About the Shakuhachi

This page is an essay on the Shakuhachi and contains personal observations. We welcome comments, suggestions and corrections.

The history of Shakuhachi (its origin)

The Shakuhachi piece “Kyorei” is said to be the oldest Shakuhachi piece known in Japan. Hottou Kokushi, a Japanese Buddhist monk, learned this one piece only while studying in China during the Southern Song Dynasty (1127 – 1279 CE) and returned to Japan in the 1200s.

    A prevalent theory on the etymology of Shakuhachi is that “during the Zhēnguàn period (627 – 649 CE) of the early Tang Dynasty, the musician Lü Cai created twelve flutes in accordance with Shí-èr-lǜ, the classical Chinese twelve pitch chromatic scale, and of those, the tube which corresponded to Huáng Zhōng, the standard tone (tonic) was 1 shaku 8 (hachi) sun in length, and therefore, the instrument came to be called Shakuhachi.”  (Source: from “Shakuhachi music is fun” by the Kyoto Wabunka No Kai, http://design.kyoto/wabunka/009-1.html)

    *Generally, the length of a standard Shakuhachi tube is to be 1 shaku 8 sun (about 54.5 cm), but 1 shaku 8 sun in the Zhēnguàn period appears to have been shorter. “1 shaku 8 sun corresponding to Huáng Zhōng during the Tang Dynasty was 43.7 cm. In China, the standard of length changed with each dynasty. A Shakuhachi whose outer rim of the blowhole was carved at a slant died out, and the dòngxiāo flute of the Song Dynasty and later has the inside of its blowhole carved.” (Source: from “Shakuhachi music is fun” by the Kyoto Wabunka No Kai)

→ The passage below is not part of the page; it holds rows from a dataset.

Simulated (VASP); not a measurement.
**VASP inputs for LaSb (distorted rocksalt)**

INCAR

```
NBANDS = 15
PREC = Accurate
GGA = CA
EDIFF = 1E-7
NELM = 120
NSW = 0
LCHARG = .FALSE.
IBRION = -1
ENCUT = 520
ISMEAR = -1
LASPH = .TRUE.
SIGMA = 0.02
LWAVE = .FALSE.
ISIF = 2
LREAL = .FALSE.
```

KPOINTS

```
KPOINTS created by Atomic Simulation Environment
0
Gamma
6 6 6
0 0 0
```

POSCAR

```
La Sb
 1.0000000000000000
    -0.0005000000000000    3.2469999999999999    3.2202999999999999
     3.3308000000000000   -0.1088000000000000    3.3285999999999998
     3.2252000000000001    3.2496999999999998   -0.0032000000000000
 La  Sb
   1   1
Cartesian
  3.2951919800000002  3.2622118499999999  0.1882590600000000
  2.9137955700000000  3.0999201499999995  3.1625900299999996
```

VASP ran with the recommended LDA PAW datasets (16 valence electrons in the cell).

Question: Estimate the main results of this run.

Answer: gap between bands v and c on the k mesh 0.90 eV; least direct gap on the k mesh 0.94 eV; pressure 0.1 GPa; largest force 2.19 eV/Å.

How, then, about the origin as a sound source?

    There is the “bone flute” as a possible origin of the flute. A bone flute made from a crane wing bone has been excavated at the Jiǎhú site in the Hénán Province in eastern central China. Research shows that it is from the Neolithic era, and is believed to be the world’s oldest flute. Bone flutes are believed to have been used to lure game animals by mimicking bird calls. Gradually, they began to be used as musical instruments to celebrate success in hunting, and with the sophistication of human esthetics, the tone holes of the bone flute increased from 5 to 7 or 8. (“National Treasures Tell Their Tales”  (2) Jiǎhú gǔdí: https://youtu.be/bsQn78eXv-w (China Radio International))


    Traditional Chinese music is in the pentatonic scale, but it was discovered that Jiǎhú bone flutes with 7 holes can produce sounds close to the Occidental heptatonic scale, and the general understanding of classical Chinese music changed because of this. In the course of 9,000 years, the bone flute evolved into the vertical and traverse bamboo flute instruments.

    Also, with respect to the bone flute, it has been noted that “one of the origins of the music culture of the Silk Road can be found in Mesopotamia of the ancient Near East. The oldest evidence relating to music in Mesopotamia goes back to the 5th century BCE. This is because bone flutes said to be from this period have been excavated.” (Genichi Tsuge, Professor Emeritus, Tokyo University of the Arts http://dsr.nii.ac.jp/music/02persian.html

    As for the world’s oldest flute, late Paleolithic era flutes made of mammoth tusks and bald eagle wing bones of about 35,000 years ago have been found at the Hohle Fels cave site in Schelklingen in southwestern Germany. (Nature, 25 June 2009 issue)
The bald eagle flute is about 22 cm long with 5 tone holes, and there are 2 deep V-shaped notches at the blowhole. (AFPBB News:  http://www.afpbb.com/articles/-/2614815)

    It may be hasty to connect the bone flute and Shakuhachi, but the similarities between the two, such as most bone flutes having 5 tone holes and the position of the blowhole, are most interesting.



Editorial postscript 

Tradition supports innovation 

The Shakuhachi was brought to Japan as a Gagaku instrument in late 7th century or early 8th century.
Subsequently, the Shakuhachi disappeared in China, and in Japan, it was eliminated from Gagaku ensembles as a result of the Imperial Court music reformation in the early Heian period. In the Kamakura period, a Zen Buddhist monk Kakushin (later, Hottou Kokushi) went to Song Dynasty China to study, and learned the piece Kyorei, and that piece only, from the 16th Zen Shakuhachi (Fuke Shakuhachi) master Zhāng Cān, which he brought back to Japan, but Fuke Zen Shakuhachi went through a decline with the anti-Buddhist movement which occurred in the Meiji period.
    Interestingly, it appears that the Shakuhachi, which was brought to Japan with the introduction of Buddhism to Japan, followed a fate similar to Buddhism which had virtually died out in India and China.
    However, just as it is said that Buddhist thought which matured in Japan returns to China and India, we firmly believe that a Shakuhachi player carries the important mission of conveying Japanese culture to China, India and the world through the Shakuhachi, the most matured soul of Japan.